Pipeline Stages
===============

.. py:currentmodule:: spdl.pipeline

:py:class:`Pipeline` is composed of multiple stages.
There are mainly three kind of stages.

- Source
- Processing
- Sink (buffer)

Source
------

The source specifies the origin of data, which is typically file paths or URLs.
The source can be set with :py:meth:`PipelineBuilder.add_source` method.
The only requirement for the source object is that it must implement
:py:class:`~collections.abc.Iterable` or :py:class:`~collections.abc.AsyncIterable`
interface.

For example

- Load a list of paths from a file.

.. code-block::

   def load_path_from_file(input_path: str):
       with open(input_path, "r") as f:
           for line in f:
               if path := line.strip():
                   yield path

- Files in directories

.. code-block::

   def find_files(path: Path, ext: str):
       yield from path.glob(f'**/*{ext}')
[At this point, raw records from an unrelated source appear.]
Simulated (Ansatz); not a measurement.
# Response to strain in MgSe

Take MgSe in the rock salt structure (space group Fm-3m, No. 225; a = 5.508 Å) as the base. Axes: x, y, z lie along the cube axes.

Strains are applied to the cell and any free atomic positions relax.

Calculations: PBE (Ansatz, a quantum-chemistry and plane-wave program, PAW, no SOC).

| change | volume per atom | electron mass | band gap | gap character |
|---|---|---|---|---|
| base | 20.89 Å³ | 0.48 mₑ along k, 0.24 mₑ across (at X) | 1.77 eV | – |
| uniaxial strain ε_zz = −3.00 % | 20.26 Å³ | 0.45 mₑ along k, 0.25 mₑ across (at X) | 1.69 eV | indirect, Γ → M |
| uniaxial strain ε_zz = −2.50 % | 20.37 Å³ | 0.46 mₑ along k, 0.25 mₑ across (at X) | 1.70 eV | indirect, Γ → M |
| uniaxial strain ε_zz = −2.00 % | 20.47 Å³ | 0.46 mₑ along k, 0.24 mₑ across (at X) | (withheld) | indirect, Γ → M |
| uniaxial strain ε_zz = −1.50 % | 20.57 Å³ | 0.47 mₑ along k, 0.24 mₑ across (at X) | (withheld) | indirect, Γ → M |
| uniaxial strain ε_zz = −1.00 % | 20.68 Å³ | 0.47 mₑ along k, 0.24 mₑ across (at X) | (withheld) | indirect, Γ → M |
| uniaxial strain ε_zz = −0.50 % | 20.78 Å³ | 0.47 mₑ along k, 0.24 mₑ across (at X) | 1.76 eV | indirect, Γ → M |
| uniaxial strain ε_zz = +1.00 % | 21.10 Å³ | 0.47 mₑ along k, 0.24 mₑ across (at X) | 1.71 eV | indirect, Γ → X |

- Asynchronously list files in remote storage

.. code-block::

   # Using some imaginary async network client
   async def list_bucket(bucket: str) -> AsyncIterator[str]:
       client = client.connect()
       async for route in client.list_bucket(bucket):
           yield route

.. note::

   Since the source object is executed in async event loop, if the source is
   ``Iterable`` (synchronous iterator), the source object must be lightweight
   and refrain from performing blocking operation.

   Running a blocking operation in async event loop can, in turn, prevent the
   loop from scheduling callbacks, prevent tasks from being canceled, and
   prevent the background thread from joining.

Processing
----------

Pre-processing is where a variety of operations are applied to the items passed
from the previous stages.

You can define processing stage by passing an operator function (callable) to
:py:meth:`~PipelineBuilder.pipe`. (Also there is :py:meth:`~PipelineBuilder.aggregate`
and :py:meth:`~PipelineBuilder.disaggregate`, which can be used to stack/unstack
multiple items.)

The operator can be either async function or synchronous function.
It must take exactly one argument†, which is an output from the earlier
stage.

.. admonition:: Note†
   :class: note

   - If you need to pass multiple objects between stages, use tuple or define a
     protocol using :py:func:`~dataclasses.dataclass`.
   - If you want to use an existing function which takes additional arguments,
     you need to convert the function to a univariate function by manually
     writing a wrapper function or using :py:func:`functools.partial`.

The following diagram illustrates a pipeline that fetch images from remote
locations, batch decode and send data to GPU.

.. mermaid::

   flowchart TD
       A[Source] --> B(Acquire data)
       B --> C(Batch)
       C --> D(Decode & Pre-process &Transfer to GPU & Convert to Tensor)
       D --> E[Sink]

An implementation could look like this.
It uses :py:func:`spdl.io.load_image_batch`, which can decode and resize images
and send the decoded frames to GPU in asynchronously.

.. code-block::

   >>> import spdl.io
   >>> from spdl.dataloader import PipelineBuilder
   >>>
   >>> def source() -> Iterator[str]:
   ...     """Returns the list of URLs to fetch data from"""
   ...     ...
   >>>
   >>> async def download(url: str) -> bytes:
   ...     """Download data from the given URL"""
   ...     ...
   >>>
   >>> def process(data: list[bytes]) -> Tensor:
   ...     """Given raw image data, decode, resize, batch and transfer data to GPU"""
   ...     buffer = spdl.io.load_image_batch(
   ...         data,
   ...         width=224,
   ...         height=224,
   ...         cuda_config=spdl.io.cuda_config(device_index=0),
   ...     )
   ...     return spdl.io.to_torch(buffer)
   >>>
   >>> pipeline = (
   ...     PipelineBuilder()
   ...     .add_source(source())
   ...     .pipe(download)
   ...     .aggregate(32)
   ...     .pipe(process)
   ...     .add_sink(4)
   ...     .build()
   ... )
   >>>
   >>> 


Sink
----

Sink is a buffer where the results of the pipeline is accumulated.
A sink can be attached to pipeline with :py:meth:`PipelineBuilder.add_sink` method.
You can specify how many items can be buffered in the sink.